Scarlet Tanager and Indigo Bunting

The month of April drifted to a quiet end with several days of picture-perfect warm, sunny weather and gentle blue skies. A very few more summer birds arrived, or passed through in migration, including one Scarlet Tanager, whose distinct chick-brrrr calls and harsh song I heard one morning, from too far back in the woods to see; and a Gray Catbird whistling its awkward but intriguing song, and mewing a raspy call in the same water oaks where I often found a pair last summer. One morning two Northern Rough-winged Swallows swooped low over the trees and road near our house – the first Rough-winged Swallows I’ve ever seen here in our neighborhood, though they’re common throughout the U.S. in summer.

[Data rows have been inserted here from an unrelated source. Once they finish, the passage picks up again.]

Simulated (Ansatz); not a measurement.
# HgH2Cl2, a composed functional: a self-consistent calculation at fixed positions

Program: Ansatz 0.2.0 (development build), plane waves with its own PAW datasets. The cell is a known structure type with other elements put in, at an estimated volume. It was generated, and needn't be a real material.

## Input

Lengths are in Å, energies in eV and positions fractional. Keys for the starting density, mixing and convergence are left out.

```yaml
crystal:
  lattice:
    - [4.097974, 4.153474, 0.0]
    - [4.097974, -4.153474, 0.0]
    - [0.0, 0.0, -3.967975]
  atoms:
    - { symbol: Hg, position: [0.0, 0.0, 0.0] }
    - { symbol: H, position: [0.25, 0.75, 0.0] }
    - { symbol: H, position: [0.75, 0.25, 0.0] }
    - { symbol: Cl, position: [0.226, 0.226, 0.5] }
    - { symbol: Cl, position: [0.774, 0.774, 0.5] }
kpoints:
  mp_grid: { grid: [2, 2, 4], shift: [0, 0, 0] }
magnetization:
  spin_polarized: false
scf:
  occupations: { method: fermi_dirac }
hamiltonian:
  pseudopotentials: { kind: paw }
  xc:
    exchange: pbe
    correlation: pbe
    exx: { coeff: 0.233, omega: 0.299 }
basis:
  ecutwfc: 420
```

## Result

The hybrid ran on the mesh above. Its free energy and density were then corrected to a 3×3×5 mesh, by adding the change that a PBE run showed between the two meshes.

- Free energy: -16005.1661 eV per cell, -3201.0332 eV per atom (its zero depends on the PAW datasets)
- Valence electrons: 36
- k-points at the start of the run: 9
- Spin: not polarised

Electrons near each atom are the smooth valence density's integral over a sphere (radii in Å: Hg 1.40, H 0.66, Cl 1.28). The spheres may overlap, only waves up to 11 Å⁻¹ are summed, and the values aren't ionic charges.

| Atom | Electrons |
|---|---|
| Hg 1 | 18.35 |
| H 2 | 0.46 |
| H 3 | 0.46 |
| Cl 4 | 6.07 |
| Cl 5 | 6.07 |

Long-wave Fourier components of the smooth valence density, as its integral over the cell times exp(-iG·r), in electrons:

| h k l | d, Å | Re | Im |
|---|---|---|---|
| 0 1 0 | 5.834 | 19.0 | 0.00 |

In the old field, a Common Yellowthroat warbled its rolling wichety-wichety-wichety song from somewhere very deep in the thickets of privet and vines. It’s almost certainly a migrant passing through because, for the past several years, I’ve occasionally heard one singing here, but only during spring or fall. They don’t usually stay for the summer. Though the small bright-yellow birds with a jaunty black mask like a shrubby, tangled habitat like this, they more often prefer somewhat wetter conditions, like lowlands or wetlands, with water somewhere nearby.

Also in the field, an Indigo Bunting arrived, and has been chanting its cheery sweet-sweet-chew-chew-sweet-sweet from perches in the very tops of small, scraggly trees or large bushes, often along the edge of the power-cut. It’s a tiny little dot of intense indigo-blue, persistently singing its sparkling, bouncing song over and over, notes of impossible beauty almost lost against the background noise of traffic on the highway nearby.